T-Mobile Baits State AGs for Merger Approval with Promises of Cheap, Free 5G Service
Nov 7, 2019, 12:39 PM by Rich Brome @richbrome
T-Mobile today announced plans to offer three new programs offering 5G service for free to certain groups, or cheaply for everyone else. The company is promising to launch the programs when and if it is allowed to merge with Sprint. Although the federal government has approved the merger, over a dozen state attorneys general are suing to stop the merger on antitrust grounds, claiming the move would lead to higher prices for consumers. The new programs are:
- Connecting Heroes Initiative: Free unlimited wireless service — including 5G data, talk, and text — for all first responders in the country. This would include every public and non-profit state and local police, fire and EMS first responder agency in the US. T-Mobile is promising to offer this program for 10 years, spending "up to $7.7 billion" on it.
- Project 10Million: In an attempt to address "the homework gap", T-Mobile will offer free mobile hotspots and 100 GB/year of free data to low-income families with children and no home internet access. The company promises to spend $700 million equipping 10 million households with free hardware, and spend $10 billion offering free service for five years.
- T-Mobile Connect: A $15/month prepaid plan available to everyone that offers 2GB of high-speed data plus unlimited talk and text. A step-up plan would offer 5GB of data for $25/month. T-Mobile also commits to increase the data limit of each plan by 0.5 GB every year for the next five years.
The AGs argue that the merger would increase prices for consumers. T-Mobile has promised to offer plans that are no more expensive than its current plans for three years.

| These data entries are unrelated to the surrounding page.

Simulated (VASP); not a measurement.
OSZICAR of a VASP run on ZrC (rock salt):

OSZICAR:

The AGs have also questioned how the merger would impact minority communities. T-Mobile promised "a groundbreaking set of diversity and inclusion initiatives in partnership with six civil rights organizations, including the National Urban League".
Mergers usually lead to job losses, a key argument made by the AGs. T-Mobile today promised to have more than 11,000 additional employees by 2024, compared to what the combined standalone companies would have.
The AGs for New York and California are leading the lawsuit. T-Mobile promised to build new "Customer Experience Centers to support customers" in those states.